Still, some business owners in California don’t believe the science and point to anecdotal observations of more fish in eastern Pacific waters to explain their skepticism, writes Amanda Nickson, The Pew Charitable Trusts.

The truth is the population is still in trouble, and its status is likely to worsen if fishermen continue to catch Pacific bluefin tuna at current levels.

According to a recent analysis by scientists with Japan’s National Research Institute of Far Seas Fisheries, the size of the bluefin stock will continue to decline through 2018, even with full implementation of existing conservation measures.

These scientists also found that, over the next decade, there is a one in three chance that the Pacific bluefin population will fall to its lowest level ever recorded. These results have been included in the latest report of the International Scientific Committee for Tuna and Tuna-like Species in the North Pacific Ocean, the group of scientists who produce assessments for the species.

Governments charged with managing this species have set an interim rebuilding target of only 6.9 per cent of the unfished size by 2024, a target that Pew does not consider to be precautionary considering the dire state of the population.

The new analysis shows that the probability of achieving such limited growth over that time has dropped from 89 per cent to 72 per cent, due to the historically low number of bluefin born in 2014. In the coming years, if the number of new fish doesn’t rebound as scientists project, the likelihood of recovery may drop further.

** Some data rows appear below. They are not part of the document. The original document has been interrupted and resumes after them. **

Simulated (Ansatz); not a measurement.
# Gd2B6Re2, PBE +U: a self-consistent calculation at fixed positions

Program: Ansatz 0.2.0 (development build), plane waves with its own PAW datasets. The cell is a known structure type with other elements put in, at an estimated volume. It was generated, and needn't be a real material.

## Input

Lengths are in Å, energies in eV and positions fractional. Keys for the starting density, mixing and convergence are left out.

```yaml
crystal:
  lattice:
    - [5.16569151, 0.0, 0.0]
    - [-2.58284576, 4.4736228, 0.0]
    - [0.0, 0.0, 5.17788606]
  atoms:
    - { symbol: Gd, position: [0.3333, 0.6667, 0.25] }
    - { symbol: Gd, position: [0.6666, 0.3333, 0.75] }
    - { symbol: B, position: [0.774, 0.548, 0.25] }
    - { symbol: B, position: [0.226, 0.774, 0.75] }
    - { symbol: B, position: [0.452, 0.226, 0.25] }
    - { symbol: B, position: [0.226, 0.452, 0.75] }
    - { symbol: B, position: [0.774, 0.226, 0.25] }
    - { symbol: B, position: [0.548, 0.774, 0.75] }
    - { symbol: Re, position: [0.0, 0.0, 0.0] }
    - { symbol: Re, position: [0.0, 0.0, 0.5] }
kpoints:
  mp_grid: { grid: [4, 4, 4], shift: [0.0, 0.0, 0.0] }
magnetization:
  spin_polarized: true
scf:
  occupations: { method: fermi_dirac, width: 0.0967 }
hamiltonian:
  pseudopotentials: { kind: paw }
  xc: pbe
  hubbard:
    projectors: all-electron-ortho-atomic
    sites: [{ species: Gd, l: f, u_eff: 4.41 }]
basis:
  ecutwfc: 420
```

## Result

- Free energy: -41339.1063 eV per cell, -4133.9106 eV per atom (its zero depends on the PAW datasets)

Pacific bluefin tuna is important to many people, so it’s easy to understand why some would be eager to grasp any sign of a potential recovery. However, the science tells us otherwise, said Ms Nickson.

The population is still far from the beginning of recovery, and is in urgent need of further protections. Strong, long-term management measures must be enacted based on that science if there is to be any future for this important species.